In 2010, Farin Bakhtiari ’14 (Psychology) and her family emigrated from Iran to the United States. She knew enough English to get along in her new country, but adjusting to a new culture while becoming the first person in her family to attend college placed multiple obstacles in her life — but they never kept her from pursuing her academic and personal goals.
Bakhtiari was one of more than 11,000 graduates from California State University, Northridge this year, receiving a master’s degree in general experimental psychology with honors. During her undergraduate studies at CSUN, she volunteered for on-campus and off-campus community services. As a graduate student, Bakhtiari served as teaching assistant and participated in department research projects. To honor her persistence and diligence, the university awarded Bakhtiari the CSUN Graduate Scholarship for 2016.
“Someone [is] out there that has invested in me and my education,” Bakhtiari said. “When we worry about money, it’s harder to focus on our education. Even if we are good students, we may have to work two or three jobs to just keep going.”
Bakhtiari said she appreciates the financial support and wants to give back to CSUN.
“Many students come from low-income families,” she said. “I can give back by supporting a scholarship later. Right now, I don’t have the financial resources, but I can mentor other students or volunteer — because now I don’t have to worry about the money aspect of my education.”
While attending Pierce Community College from 2010-12, Bakhtiari took several courses in sociology and psychology. After consulting with her advisor, Bakhtiari decided to become a psychology major when she transferred to CSUN.
“At CSUN, I have been involved in many activities to immerse myself in the psychology field,” she said. “[I explored] the various options available to psychology majors, [which helped] me decide on my future educational and career goals.”

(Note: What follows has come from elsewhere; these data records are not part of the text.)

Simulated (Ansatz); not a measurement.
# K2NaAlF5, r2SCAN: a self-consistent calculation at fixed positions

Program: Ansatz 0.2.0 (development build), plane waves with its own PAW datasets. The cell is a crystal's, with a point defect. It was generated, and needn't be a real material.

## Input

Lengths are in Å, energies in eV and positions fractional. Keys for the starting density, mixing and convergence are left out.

In her first year at CSUN, Bakhtiari became a peer educator for CSUN’s Blues Project, an initiative for depression and suicide prevention. She completed 120 hours of training, gave presentations and educated college and university students about depression.
“This experience opened my eyes to the importance of providing fact-based information about mental health, and how much difference these workshops can provide to individuals in need,” she said.
Beyond her campus involvement, Bakhtiari contributed to local community services. She volunteered for the National Alliance on Mental Illness (NAMI), gaining firsthand experience with families affected by mental illness.
“[It] made me more sensitive, understanding and realistic about mental illnesses,” she said.
While volunteering at NAMI, Bakhtiari helped Iranian families who had recently immigrated to the United States to identify resources, using her bilingual skills in English and Farsi
“Helping recent immigrants assimilate to the United States’ culture while still celebrating their native culture has sparked my interest in understanding how family dynamics influence positive mental health in immigrant families, as they experience the acculturation process,” she said. “I am very interested in how immigrant families cope with acculturative stress.”
As an undergraduate student at CSUN, Bakhtiari became a teaching assistant for a junior-level research methods class. As a graduate student, she taught the statistics lab PSY320L, which sparked her passion for teaching.
She also worked part-time as a student assistant in CSUN’s Department of Psychology and in the department’s psychology research office, working closely with students.
For the past three years, Bakhtiari has worked on the department’s Adolescent and Adult Adjustment research project. She examined how neighborhood, family, peer and school climates related to adolescents’ and young adults’ academics and mental health. Bakhtiari was quickly promoted to assistant lab supervisor and then to lab supervisor.
“Joining this lab was the most influential experience in my educational path, because it allowed me to discover my passion for conducting research,” she said.
This fall, Bakhtiari will move on to the University of Texas at Austin to pursue a Ph.D. in human development and family sciences, aiming for a research-based teaching career.
“Having firsthand experience with marginalization as well as immigration, I am ready to commit my academic life to those who need it most,” Bakhtiari said. “It is my deepest desire to secure a position in a diverse university where I can teach and mentor students, and continue my research on marginalized and underrepresented individuals and families.”